I'm trying to write a program that creates a grid with set values filling each of the 4 outer edges, then fills in the other squares with the average value of their 4 adjacent squares, and keeps doing that until the grid becomes more or less constant.
The program creates grids 1 and 2 with the constant squares filled in and everything else set to 0, averages all the variable squares one at a time in grid 1, then checks grid 1 against grid 2 one square at a time. If any point on grid 1 is more than .001 away from the same point on grid 2, it sets "f" to 1, and then copies grid 1 to grid 2. After the copying, it prints f, checks if f=1, and if so, it goes back to the averaging step, where f is reset to 0. What should happen is, once grid 1 and grid 2 are almost exactly the same, f will stop being set to 1, so the if statement will register false, the goto statement won't trigger, and it'll move onto the next step of printing the grid out. But it's triggering the goto statement whether or not f is 1.
First why are you using goto? This loop construct should only be used very rarely, you should re-factor your code to use one of the other loop constructs.
The goto loop is considered a very bad practice because it leads to non-structured programming. You should learn to properly use functions and the other loop constructs. In this case I suggest a simple do/while{} or while loop.
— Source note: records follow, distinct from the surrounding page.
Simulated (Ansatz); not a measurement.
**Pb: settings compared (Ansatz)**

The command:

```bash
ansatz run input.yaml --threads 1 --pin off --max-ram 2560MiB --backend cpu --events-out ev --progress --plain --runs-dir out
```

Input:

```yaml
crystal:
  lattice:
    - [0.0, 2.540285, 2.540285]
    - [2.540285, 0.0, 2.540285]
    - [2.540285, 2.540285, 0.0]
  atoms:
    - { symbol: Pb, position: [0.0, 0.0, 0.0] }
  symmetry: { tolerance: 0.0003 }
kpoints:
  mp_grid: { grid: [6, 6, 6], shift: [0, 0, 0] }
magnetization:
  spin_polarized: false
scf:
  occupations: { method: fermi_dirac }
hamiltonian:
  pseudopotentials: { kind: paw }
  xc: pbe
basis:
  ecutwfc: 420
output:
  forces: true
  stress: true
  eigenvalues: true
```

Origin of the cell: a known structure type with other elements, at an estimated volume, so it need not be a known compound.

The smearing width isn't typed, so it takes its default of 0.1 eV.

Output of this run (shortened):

And I don't know what "operator= is assignment" means. Should I be using "if (1 = f)"?
Do you know the the difference between assignment and comparison?
In C/C++ there is a different operator for assignment, operator= and comparison, operator==. When you want to compare a value use the comparison operator. When you want to assign a value to an object use the assignment operator.
And other than the use of the incorrect operator your loop looks valid.